My attending SF conventions is a surprisingly hard thing to explain to my colleagues and parishioners back home. “You’re going to do what?” “Why?” “You’re into spaceships and things?” And of course the perennial, “So do you dress up in costume?”
To be honest, I don’t mind those kind of questions anymore.
The SF and fantasy subculture, despite being all over our cinema and television
screens, filling our bookshops and being pretty much the language of the
internet, is still rather poorly understood by the average person in the
street, or in my specialised case, the average person in the pew. In fact,
coming out as an SF and fantasy fan in the Church of England is pretty much as
hard as coming out as a Christian among my SF peers. Neither side, on the
whole, seems to get the other. That’s not to say there is no crossover at all.
Certainly, in American SF fandom there seem to be a relatively high number of
Christian fans, although in my experience thus far there are far fewer in the
corresponding British groups.
So, at the beginning of any kind of meeting between these
worlds there are a lot of basic questions and assumptions to get past before
any kind of meaningful conversation can take place. Yes, I’m into spaceships, and
have been since I was old enough to start picking books out of my primary
school library. No, I don’t wear costumes. More because I don’t have the skills
to make them or the flair to wear them than any kind of deeper reasoning.
And on the other side… Yes, I believe in God. Yes, a God who
created the Universe. Yes, I do believe that all the time. No, I don’t think He
did it in seven days.
The thing is, once you do get past those basic questions,
once you’ve established that the things you believe or enjoy don’t
automatically make you a nutter, then the conversations really start. And they
can be amazing. Because these days there is that lack of simple general knowledge
about the things either cultural group get up to, there is a curiosity and
openness that can stimulate some great dialogues.
Witnessing
I enjoy sharing my love of SF with my congregation,
especially my firm belief that the flexibility of the genre allows for the exploration
of deep questions about the world, spirituality and human nature that might not
be possible in other forms of literature or media. I’ve not delivered a Doctor Who related sermon yet, but with
the new season already begun, it may only be a matter of time before that
happens.
When it comes to speaking about my faith at SF conventions,
I feel that this is actually a part of the ministry to which I’m called. My
calling isn’t just to serve a single parish. Rather, it’s to be a witness in
the wider world, which for me includes the world of Science Fiction. More than
often, this witnessing is a delicate thing. There is often history and hurt for
people in their experiences with Christianity or organised religion in general.
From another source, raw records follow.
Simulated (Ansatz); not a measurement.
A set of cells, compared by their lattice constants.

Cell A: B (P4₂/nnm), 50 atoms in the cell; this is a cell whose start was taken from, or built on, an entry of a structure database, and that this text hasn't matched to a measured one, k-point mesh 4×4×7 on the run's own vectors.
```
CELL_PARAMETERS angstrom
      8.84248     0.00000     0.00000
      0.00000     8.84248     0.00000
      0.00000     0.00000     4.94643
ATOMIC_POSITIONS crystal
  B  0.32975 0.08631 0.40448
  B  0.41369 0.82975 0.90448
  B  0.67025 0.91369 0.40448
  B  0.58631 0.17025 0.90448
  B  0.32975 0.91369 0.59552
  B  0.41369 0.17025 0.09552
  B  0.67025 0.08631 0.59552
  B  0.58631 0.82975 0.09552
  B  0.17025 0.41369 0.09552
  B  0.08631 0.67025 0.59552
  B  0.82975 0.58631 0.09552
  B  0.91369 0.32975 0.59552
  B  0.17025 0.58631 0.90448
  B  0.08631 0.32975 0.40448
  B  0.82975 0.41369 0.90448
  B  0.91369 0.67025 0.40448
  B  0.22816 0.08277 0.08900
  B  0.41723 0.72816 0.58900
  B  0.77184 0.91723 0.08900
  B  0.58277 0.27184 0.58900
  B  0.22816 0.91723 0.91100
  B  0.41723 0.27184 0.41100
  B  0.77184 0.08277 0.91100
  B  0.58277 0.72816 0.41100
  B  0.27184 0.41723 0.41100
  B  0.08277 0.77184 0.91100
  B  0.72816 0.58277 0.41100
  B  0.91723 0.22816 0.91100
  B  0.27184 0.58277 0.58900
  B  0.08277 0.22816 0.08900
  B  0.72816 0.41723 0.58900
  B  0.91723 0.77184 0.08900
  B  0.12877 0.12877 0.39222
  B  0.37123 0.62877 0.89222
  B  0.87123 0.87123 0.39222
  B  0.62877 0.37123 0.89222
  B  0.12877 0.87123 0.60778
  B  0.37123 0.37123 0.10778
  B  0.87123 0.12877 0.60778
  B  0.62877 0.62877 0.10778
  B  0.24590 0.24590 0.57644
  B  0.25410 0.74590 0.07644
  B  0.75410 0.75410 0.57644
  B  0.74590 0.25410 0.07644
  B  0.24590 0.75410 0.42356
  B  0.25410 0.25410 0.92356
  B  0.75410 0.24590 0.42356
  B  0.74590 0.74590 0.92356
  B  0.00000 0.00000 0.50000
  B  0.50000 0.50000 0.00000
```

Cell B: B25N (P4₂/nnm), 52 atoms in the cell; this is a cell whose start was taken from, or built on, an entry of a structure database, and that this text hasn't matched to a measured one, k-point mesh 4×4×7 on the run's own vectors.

My role isn’t one of proselytising. It can’t be. Instead, I need to be a living
representative of what I believe, and where possible, and where I’m empowered
to be, a conduit for the love and acceptance that I believe God offers to all
people, everywhere. That can take the form of private conversations where
people need to talk through their spiritual burdens. It can take the form of
the cut and thrust of more academic debate, about evolution, understandings of
the Bible or my thoughts on Jesus’ relationship with the Old Testament Law,
where my theological training is at its most useful. Or it can take the form of
participating in programme panels about the role or representation of faith in
the SF genre.
At CONvergence I was glad to be included as a speaker on two
faith-related panels: “The Importance of Faith in Fiction” and “The Christian
Roots of Modern Fantasy”. With my growing confidence in my own ministry, I’m
enjoying these kinds of panels more and more. I can speak clearly about issues
that are close to my heart, and connect not just with my fellow panellists, but
with everyone who packed into that particular convention room to listen to, and
often to debate with, us. Again, the aim isn’t to evangelise. It’s to enable
conversations, to share thoughts and understandings, to broaden minds on every
side. And I love it. I really do.
Pulling down the barriers
I delivered a sermon this Sunday, the 2nd September, entitled: “Religion: Cause of all the World’s Problems?” It was about how believers, and Christians in particular, are often not the best witnesses we can be. The God I follow, who I believe was incarnate in the person of Jesus of Nazareth, is a God of revolution. He’s about overturning the human desire and yearning to build walls around ourselves and our communities and judge those on the outside. Jesus was about radical openness for the outsider, about destroying the barriers that keep us apart. And following that example can be hard. It can be easy for non-Christians to look at the way some Christians behave or express themselves and honestly think that there is nothing there of Christ at all.
So the challenge is to live his example – loving, listening,
and confronting the walls that humans insist on building to exclude and judge
others. And as a Christian, as a priest, as an SF fan, I need to do that from
the altar, from the pulpit, from the dealers’ room floor, equally.
And if I can do that just a little, who knows how many
barriers may come down, how many better relationships built?